I’ll apologize up front if a lot of this is too vague to really follow. I hope that it isn’t, but I also don’t want to speak in specifics too much, out of respect for some of my other family members, and also because telling this entire story would take a novel. I just needed to get this out.
I have been dwelling for a long time now on my history. Or my family’s really. A lot of it is painful, and ugly, and in some cases not what I will divulge here, or at least not now. Some parts are not mine to share. I wasn’t directly subjected to most of the dysfunction of my extended family. So I don’t write this to share my own experiences for the most part. But I do wonder a lot about the impact of events that happened before my life began. Maybe getting another year older has made me wonder more about my past. Maybe it’s being a mother. Maybe losing my own mother has made me think about the legacy left to me, and the one I will leave for my daughters. Maybe it’s all of those things.

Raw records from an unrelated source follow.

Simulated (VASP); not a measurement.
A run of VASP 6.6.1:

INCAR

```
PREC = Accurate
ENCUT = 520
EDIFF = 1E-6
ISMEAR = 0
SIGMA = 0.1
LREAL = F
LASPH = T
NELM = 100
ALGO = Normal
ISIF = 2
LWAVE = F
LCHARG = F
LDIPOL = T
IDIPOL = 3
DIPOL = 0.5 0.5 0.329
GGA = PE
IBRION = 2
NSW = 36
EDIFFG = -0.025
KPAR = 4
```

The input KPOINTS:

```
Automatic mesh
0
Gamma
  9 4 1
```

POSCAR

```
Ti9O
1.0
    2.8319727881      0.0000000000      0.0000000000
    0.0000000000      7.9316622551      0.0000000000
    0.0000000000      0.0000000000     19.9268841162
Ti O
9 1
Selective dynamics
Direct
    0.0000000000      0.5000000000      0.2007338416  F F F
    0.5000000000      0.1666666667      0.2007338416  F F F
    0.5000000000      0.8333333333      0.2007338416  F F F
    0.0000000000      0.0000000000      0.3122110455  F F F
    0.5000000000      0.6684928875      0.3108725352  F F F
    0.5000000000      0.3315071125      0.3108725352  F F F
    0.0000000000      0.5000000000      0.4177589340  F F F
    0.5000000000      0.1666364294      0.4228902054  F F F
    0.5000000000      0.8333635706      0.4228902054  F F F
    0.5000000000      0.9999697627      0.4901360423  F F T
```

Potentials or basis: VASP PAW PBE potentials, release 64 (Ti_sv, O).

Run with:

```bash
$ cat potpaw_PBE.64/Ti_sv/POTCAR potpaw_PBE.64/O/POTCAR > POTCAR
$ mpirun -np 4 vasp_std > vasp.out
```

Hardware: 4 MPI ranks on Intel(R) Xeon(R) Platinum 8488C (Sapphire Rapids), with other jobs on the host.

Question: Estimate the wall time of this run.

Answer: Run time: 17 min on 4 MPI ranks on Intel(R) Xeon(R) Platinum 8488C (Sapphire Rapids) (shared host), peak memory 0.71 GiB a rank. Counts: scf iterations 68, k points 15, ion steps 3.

I have said before in another post that losing your mother feels like floating alone in the middle of the ocean, far from where you started, unable to get back there, scared, and desperately lonely. I am surrounded by and blessed with loving family, and loyal friends. But I still feel lonely a lot of the time. It runs deeper than just feeling “alone.” I think some of that feeling gets more complicated when you exist in a broken family. I’ll only speak of my mother’s lineage here, though my father’s isn’t anything to brag about.
My mother was amazing at the job of being a parent, despite the emptiness she grew up in. She was natural at it. But she also struggled with what her own childhood did to her. She was always sad about it (under the surface at least), and at times very depressed. I have known all of my life that my mother was abused as a child. Physically (severely) by her mother for most of her childhood, and sexually by her uncle when she was only four. When she told her parents it had happened, they made her apologize to him. She was always open about these things with my brother and me. The knowledge of it shaped who I was as a child, who I became as an adult, and who I am as a mother. I had a very good childhood. It wasn’t perfect, nothing is, but it was very good. Sometimes the dysfunction found it’s way into my youth even though my parents worked very hard to protect my brother and me from it. I was eleven when an extended family member was arrested for stalking us. In front of our house. The arrest was the first part of the conclusion to something that had been going on for years. That’s a challenging thing to wrap your head around as a little kid. Other things I watched from a distance, wishing I could fix them, or that I could somehow heal the hurt caused by other people. I understand now that I couldn’t have.
So what I have ended up doing for a lot of the time my brain is mulling over all of this reality and all of this past, is dwelling on what could, or really should, have been. What would life be like now if my mom wasn’t abused? I wonder what went wrong, and at what point, in the history of the generations before her and her siblings. I wonder why a huge collection of adults couldn’t just grow up and act like adults. Why they couldn’t do better by their children, their nieces, their nephews, and their grandchildren. Sometimes it makes me sad, and usually it just makes me angry. I don’t really carry it around all of the time, probably because I have had most of my life to adjust to the idea of this broken mess. The extended family I do have in my life is priceless. They are people I wouldn’t trade for anything, and I am grateful for them.
So I don’t mean to imply that I am some damaged person because of what I come from. I actually feel saved from it in many ways. But I do feel impacted by it, and shaped by it. And for whatever reason, that feels very significant in dealing with this grief of mine.